Calls have been made for Irish Water to explain how contaminated water was allowed to enter the water supplies of over 600,000 people last week.
On Tuesday, October 22, Irish Water issued a boil-water notice for households in North Co. Dublin Kildare and Meath as untreated water – containing cryptosporidium and giardia parasites – seeped into the fresh water supply caused by a “small mechanical failure” at Leixlip Treatment Plant.
The boil-water notice was lifted on Friday after an audit was taken at the plant.
The decision was jointly made by the Environmental Protection Agency (EPA), the HSE and Fingal County Council.
Now, however, local politicians and activists are calling on Irish Water to explain what caused the oversight.
Housing Minister, Eoghan Murphy TD said that he was “extremely concerned to hear that the EPA found no system was in place to respond adequately to process alarms at the water treatment plant serving a major part of our capital city and surrounding area.
“Irish Water must now work with Fingal County Council to ensure there is no repeat of this type of incident,” he said.
Representatives of Irish Water have agreed to appear in front of the Oireachtas housing committee next month to answer questions on the mechanical failure. Noel Rock TD (FG), chairman of the committee asked the governmental body to appear at its November 5 meeting.
Social Democrats councillor for Lusk, Paul Mulville said he has also invited Irish Water to attend the next county council meeting.

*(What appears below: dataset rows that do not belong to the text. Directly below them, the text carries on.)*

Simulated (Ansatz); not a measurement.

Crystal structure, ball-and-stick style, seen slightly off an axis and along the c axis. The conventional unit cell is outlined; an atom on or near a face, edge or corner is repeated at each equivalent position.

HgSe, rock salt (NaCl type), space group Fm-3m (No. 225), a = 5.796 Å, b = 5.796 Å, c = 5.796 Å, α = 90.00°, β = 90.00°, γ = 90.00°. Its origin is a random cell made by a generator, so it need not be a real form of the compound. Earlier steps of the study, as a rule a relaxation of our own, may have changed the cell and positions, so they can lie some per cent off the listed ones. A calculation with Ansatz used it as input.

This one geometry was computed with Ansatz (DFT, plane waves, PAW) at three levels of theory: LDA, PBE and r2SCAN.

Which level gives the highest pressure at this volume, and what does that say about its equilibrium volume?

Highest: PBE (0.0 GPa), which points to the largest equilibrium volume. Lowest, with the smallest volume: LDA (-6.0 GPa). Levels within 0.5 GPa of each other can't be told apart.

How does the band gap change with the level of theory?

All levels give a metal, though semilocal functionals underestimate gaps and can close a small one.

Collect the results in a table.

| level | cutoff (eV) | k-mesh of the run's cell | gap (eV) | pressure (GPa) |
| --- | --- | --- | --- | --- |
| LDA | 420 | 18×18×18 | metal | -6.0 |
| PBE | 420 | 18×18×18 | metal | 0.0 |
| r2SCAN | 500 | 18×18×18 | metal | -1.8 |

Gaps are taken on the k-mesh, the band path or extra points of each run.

“I am calling on Irish Water management to appear before our next Council meeting, on Monday November 11, 5pm, and tell us exactly what is going on with the water treatment plan in Leixlip, in open and on the public record, and answer questions from the public.
“Irish Water have always declined to come to public meetings in Fingal County Council
“Now. they must do so, and they must be held accountable!
“This is now a matter of public health and wellbeing, and there can be no excuses,” he said.
Sinn Féin spokesman on water Eoin O’Broin TD said Irish Water had “some serious questions to answer”.
He said: “A report from the EPA back in March raised concerns about potential operational failures at the same plant and made eight recommendations on how to address these issues.
“So, what Irish Water need to state is, is the contamination of the water supply as a result of what the EPA identified as a concern in March?
“If so, why didn’t Irish Water and the operators of the plant prioritise addressing these concerns?”
Emma Kennedy, solicitor and water activist says that “a lot is still not clear with want went wrong with the water last week.
“Leixlip recently underwent a major overhaul. €30m in public funds were spent in giving the entire plant an upgrade – nothing should have went wrong at Leixlip.”
Kennedy says that the failure to address the issues that arose at the plant in March is worrying and there are “questions about trust, questions about accountability.”
In response to the complaints, Yvonne Harris, head of customer relations at Irish Water, said: “Irish Water acknowledge and understand the impact of this boil water notice on the 600,000 people affected and we sincerely regret the inconvenience.
“We endeavoured to keep the public up to date at every stage and we are grateful to the media, elected representatives and members of the public who shared the information on social media and who supported family, friends and neighbours.”